Wednesday, July 10th, 8:30 AM - 10:00 AM

Birnbaum image The UPA 2002 conference keynote speaker will be Dr. Joel Birnbaum, Special Technical Assistant to the Chairman and CEO of the Hewlett-Packard Company. Dr. Joel Birnbaum talk is entitled "The Domestication of Computers". The domestication of animals was a crucial step in the development of civilization; as humans learned to tame wild animals to permit access by ordinary people, they also developed selective breeding techniques for optimizing the animals' desirable characteristics. The horse or turkey of today, for example, is vastly different from its primitive ancestor. As computers and digital devices become pervasive in our society, it seems appropriate to consider whether we are evolving them appropriately, particularly in terms of universal accessibility and the supporting hardware, software and communications architectures. This talk begins by examining where we are today, and how we got here. It then presents a personal view, in light of projected usage and emerging technologies, of what we might aspire to, and presents some speculative examples of the new breed of information appliances and the infrastructure needed to support them.

Biography:

Joel S. Birnbaum Ph.D. is Special Technical Assistant to the Chairman and CEO of the Hewlett-Packard Company (HP). In this newly created position, he reports directly to HP CEO, President and Chairman Carly Fiorina. Dr. Birnbaum's role is to continue to help the company shape its technology strategy and to communicate this strategy to the marketplace. Before assuming his current role, Dr. Birnbaum was senior vice president for research and development (R&D) and director of HP Laboratories-a role he retired from in February 1999. He was responsible for the coordination of worldwide activities in R&D and served as the company's chief technical officer.

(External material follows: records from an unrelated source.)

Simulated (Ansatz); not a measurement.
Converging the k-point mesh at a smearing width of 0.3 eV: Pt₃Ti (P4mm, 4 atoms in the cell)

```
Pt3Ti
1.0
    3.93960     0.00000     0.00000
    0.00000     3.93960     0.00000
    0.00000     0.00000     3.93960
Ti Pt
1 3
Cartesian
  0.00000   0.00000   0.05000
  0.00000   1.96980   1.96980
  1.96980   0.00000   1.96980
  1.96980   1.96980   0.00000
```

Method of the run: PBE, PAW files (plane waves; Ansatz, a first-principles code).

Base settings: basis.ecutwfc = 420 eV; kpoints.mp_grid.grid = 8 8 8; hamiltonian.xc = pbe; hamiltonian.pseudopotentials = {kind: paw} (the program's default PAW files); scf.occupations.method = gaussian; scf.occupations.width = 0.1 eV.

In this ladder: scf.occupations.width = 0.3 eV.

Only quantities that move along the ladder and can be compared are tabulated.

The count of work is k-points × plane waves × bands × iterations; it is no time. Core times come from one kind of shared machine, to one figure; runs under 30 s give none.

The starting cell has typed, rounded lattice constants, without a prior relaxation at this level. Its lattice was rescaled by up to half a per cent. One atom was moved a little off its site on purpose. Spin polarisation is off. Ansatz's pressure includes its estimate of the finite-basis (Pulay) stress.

Dr. Birnbaum joined HP in 1980 after 15 years at IBM Corporation's Thomas J. Watson Research Center in Yorktown Heights, NY, where he last served as director of computer sciences. He was the founding director of the Computer Research Center within HP Labs. One of the technologies developed under his direction was the precursor of HP Precision Architecture, the basis for all Hewlett-Packard's RISC computers.

In 1984, Dr. Birnbaum was named director of HP Labs and an HP vice president. In 1986, he was named general manager of the Information Technology Group. He was responsible for the development of all core hardware platforms and systems software for the Precision Architecture product line.
After the first successful shipment of these systems in 1988, Joel Birnbaum was named general manager of the new Information Architecture Group, which developed systems architectures for cooperative-computing environments. This became the basis for HP's open client server system products. In 1991, he was elected senior vice president of R&D and director of HP Laboratories. In this role, as a member of the Management Staff, he was responsible for coordinating HP's global research and development, directing central research, and acting as the technology spokesman for the company.

Joel Birnbaum was born in the Bronx, N.Y. He holds a bachelor's degree in engineering physics from Cornell University in Ithaca, N.Y., and master's and doctoral degrees in nuclear physics from Yale University in New Haven, Conn. Dr. Birnbaum was elected to the National Academy of Engineering in 1988 and is a Fellow of the Institute of Electrical and Electronic Engineers, a Foreign Member of the Royal Academy of Engineering of the UK, a Fellow of the California Council on Science and Technology, a Sheffield Fellow of Yale University, and a Fellow of the Association of Computing Machinery. He has been granted an honorary doctorate by the Technion University of Israel and was the year 2000 winner of the IEEE Weber Prize, given for career engineering management achievement. Joel Birnbaum's board memberships include the Corporation for National Research Initiatives, the Technion University of Israel, Veridian Corporation, Indigo Corporation, Hermes Softlabs, the Euphrat Museum of Art, and the Monterey Bay Aquarium Research Institute. He also serves on advisory councils at Exemplary and Digital Archway corporations.